How to remove and rejoin a faulty node in Aria Automation 8.x Cluster
search cancel

How to remove and rejoin a faulty node in Aria Automation 8.x Cluster

book

Article ID: 345933

calendar_today

Updated On:

Products

VMware Aria Suite

Issue/Introduction

How to remove and rejoin a faulty node in Aria Automation 8.x Cluster.

Environment

 VMware Aria Automation 8.x

Resolution

If it is determined that a node is faulty and we need to remove and rejoin the node in the cluster, take the following steps.

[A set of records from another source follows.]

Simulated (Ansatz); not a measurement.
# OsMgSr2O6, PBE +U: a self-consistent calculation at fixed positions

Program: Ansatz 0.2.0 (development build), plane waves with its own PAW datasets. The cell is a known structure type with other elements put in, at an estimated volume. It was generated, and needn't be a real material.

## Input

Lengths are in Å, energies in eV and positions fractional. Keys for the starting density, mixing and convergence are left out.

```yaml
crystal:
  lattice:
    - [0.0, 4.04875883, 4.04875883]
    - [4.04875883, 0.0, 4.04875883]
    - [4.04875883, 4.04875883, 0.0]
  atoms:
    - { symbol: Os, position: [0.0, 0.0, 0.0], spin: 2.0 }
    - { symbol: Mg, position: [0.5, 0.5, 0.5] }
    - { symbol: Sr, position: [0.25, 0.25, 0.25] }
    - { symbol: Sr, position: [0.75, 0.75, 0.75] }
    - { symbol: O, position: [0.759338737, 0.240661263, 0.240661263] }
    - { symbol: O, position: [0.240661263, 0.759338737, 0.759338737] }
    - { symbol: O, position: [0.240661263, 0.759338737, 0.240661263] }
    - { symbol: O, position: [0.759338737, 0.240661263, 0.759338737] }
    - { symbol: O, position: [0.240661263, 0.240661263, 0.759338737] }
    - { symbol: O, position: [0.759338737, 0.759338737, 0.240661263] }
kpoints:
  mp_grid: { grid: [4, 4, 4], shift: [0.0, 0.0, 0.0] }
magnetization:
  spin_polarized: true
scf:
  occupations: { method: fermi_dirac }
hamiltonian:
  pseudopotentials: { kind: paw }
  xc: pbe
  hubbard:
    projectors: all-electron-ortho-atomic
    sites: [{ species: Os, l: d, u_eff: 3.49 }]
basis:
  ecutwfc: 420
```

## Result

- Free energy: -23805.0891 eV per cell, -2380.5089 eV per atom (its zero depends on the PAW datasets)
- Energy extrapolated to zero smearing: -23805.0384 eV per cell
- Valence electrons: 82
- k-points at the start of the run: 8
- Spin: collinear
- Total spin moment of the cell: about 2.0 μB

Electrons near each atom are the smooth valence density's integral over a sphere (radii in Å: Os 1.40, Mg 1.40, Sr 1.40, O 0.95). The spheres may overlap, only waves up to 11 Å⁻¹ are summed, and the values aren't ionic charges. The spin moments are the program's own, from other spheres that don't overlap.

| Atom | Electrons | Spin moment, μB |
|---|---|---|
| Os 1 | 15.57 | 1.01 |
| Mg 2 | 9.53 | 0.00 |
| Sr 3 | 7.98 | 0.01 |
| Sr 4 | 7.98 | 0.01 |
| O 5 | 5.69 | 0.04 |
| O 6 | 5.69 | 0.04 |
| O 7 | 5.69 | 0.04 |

  1. In vCenter, take backup snapshots of every appliance in the VMware Aria automation HA configuration.(Non-Memory)
  2. From a root command line on any healthy node, run the following:
kubectl get pod `vracli status | jq -r '.databaseNodes[] | select(.["Role"] == "primary") | .["Node name"]' | cut -d '.' -f 1` -n prelude -o wide --no-headers=true
example:
postgres-0 1/1 Running 0 39h ##.###.#.## healthy_node-fqdn-xxx-xx.company.com <none> <none>
Important:The primary database node must be one of the healthy nodes.  If the primary database node is faulty, contact technical support instead of proceeding.
  1. From the root command line of the healthy node, remove the faulty node.
vracli cluster remove faulty-node-FQDN
  1. From the Faulty node, join the vRealize Automation cluster.
vracli cluster join primary-DB-node-FQDN
  1. Login as root to the command line of the primary database node.
  2. Deploy services on the cluster by running the following script.
/opt/scripts/deploy.sh
  1. Verify by running the command the node is joined and in "Ready" State:
kubectl get nodes

Additional Information

If the faulty node has a damaged etcd database or other Kubernetes elements, even after being removed from the cluster, then you can reset the k8s system by running this command on the faulty node:

  • vracli cluster leave

 

This can allow the faulty node to join the cluster in cases where the vracli cluster join command above hangs indefinitely (giving no output after 10-15 minutes).